What burning question(s) about Civ 7 gameplay you still have?
I wonder how resources stack with multiple copies. I know the military bonus stack so you can have +2 combat strength with 2 copies. With Marble do you get +10% production on Wonders placed in Grassland, Tundra and Marine tiles production per copy? That seems very powerful. If it's true are resource copies distributed in a way to make it hard to get multiples?
Do Codices and Relics persist beyond their relevant Age?
There appears to be a limit on the number of Trade Routes you can have. What determines the Trade Route limit?
How many Trade Routes can a Merchant or Trade Ship create?
Can you make your trade Route range longer, perhaps by making Trading Posts like in Civ 6?
Do Trade Route travellers still move one tile at a time?
Can you cancel your Trade Routes?
How many roads can a Merchant make?
Do roads affect how fast an Army Commander can summon a reinforcement unit?
Can you diplomatically ask other civs to stop trading with a target civ?
How are Military buildings different from Production buildings?
Can you overbuild buildings of the same Age?
Is there a benefit for destroying Independent People camps instead of befriending them?
Are Independent People aggressive like barbarians?
What happens if you eliminate all the other civs on the map in Exploration?
Are there marine tiles that can end naval and embarked units' movement?
Do all naval units have ranged attacks?
Do naval units take cities in the same way that land units do (destroying fortifications and moving into all districts?)
Are siege units still unable to move and shoot on the same turn?
Are ranged units still unable to enter enemy city tiles?
Do fortification improvements (Han and Ming Great Walls) count as districts that must be conquered to capture a city?
Is there any way to give city walls a ranged attack a la Civ 6?

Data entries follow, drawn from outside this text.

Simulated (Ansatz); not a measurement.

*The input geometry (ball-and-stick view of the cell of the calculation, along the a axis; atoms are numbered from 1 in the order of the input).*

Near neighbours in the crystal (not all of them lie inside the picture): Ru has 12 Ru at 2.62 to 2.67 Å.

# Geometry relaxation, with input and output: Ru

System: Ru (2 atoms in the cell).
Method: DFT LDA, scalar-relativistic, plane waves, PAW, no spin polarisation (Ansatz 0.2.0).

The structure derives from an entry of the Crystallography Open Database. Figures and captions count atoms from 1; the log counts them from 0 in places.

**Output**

Are existing unique military and civilian units' special traits and abilities passed to generic units in the next Age? (Example: a completed Burning Arrow's ability to ignite tiles is transferred to the Heavy Archer it becomes in Exploration)
Can units pass through other civs' fortified districts when not at war?
Do unique buildings and tile improvements that receive added bonuses from researched civics keep those added bonuses in later Ages?
Are civs locked to three unlock conditions max? If someone mods in a bunch of American leaders or Chinese leaders, you'd presumably want all of them to be able to unlock their respective vanilla civilizations. Will unlock paths and conditions change/expand as more civs are added through DLC?
I dont have any specific questions currently but more general ones. I want to see how meaningful player decisions are. How is the AI. How much busywork is there. What crazy combos are there. Is it fun.
I suspect not, since the Scientific Legacy Golden Age bonus for Antiquity and Exploration allow for the Academy and University respectively to "keep their base yields, adjacency bonuses, and effects in the next age." This suggests to me that the codex slots disappear from the Academy - and additionally, in the Exploration stream when Carl was looking at the great works screen there didn't seem to be any sign of codices..
(Side note: Not sure I'm a fan of the super tall column with only two words per line, it makes for a very scroll wheel intensive read )
Is there an advanced city view that has more useful information?
What actually goes into completing the Victory Projects?
I suspect not, since the Scientific Legacy Golden Age bonus for Antiquity and Exploration allow for the Academy and University respectively to "keep their base yields, adjacency bonuses, and effects in the next age." This suggests to me that the codex slots disappear from the Academy - and additionally, in the Exploration stream when Carl was looking at the great works screen there didn't seem to be any sign of codices..
(Side note: Not sure I'm a fan of the super tall column with only two words per line, it makes for a very scroll wheel intensive read )
For me, the big one is, has it worked? They've been pretty clear in their intentions to solve my two biggest problems with the franchise (snowballing and end game monotony), to what extent have they achieved this?
To be more specific, I'm very intrigued by diplomacy. It sounds great on paper but how does it actually work in practice? Will it finally feel like I can influence world events without directly going to war?
Is is just two key words to descibe them, or does it mean playing them will give free legacy points in those categories, or playing that civ can give legacy points only in that category?
Is is just two key words to descibe them, or does it mean playing them will give free legacy points in those categories, or playing that civ can give legacy points only in that category?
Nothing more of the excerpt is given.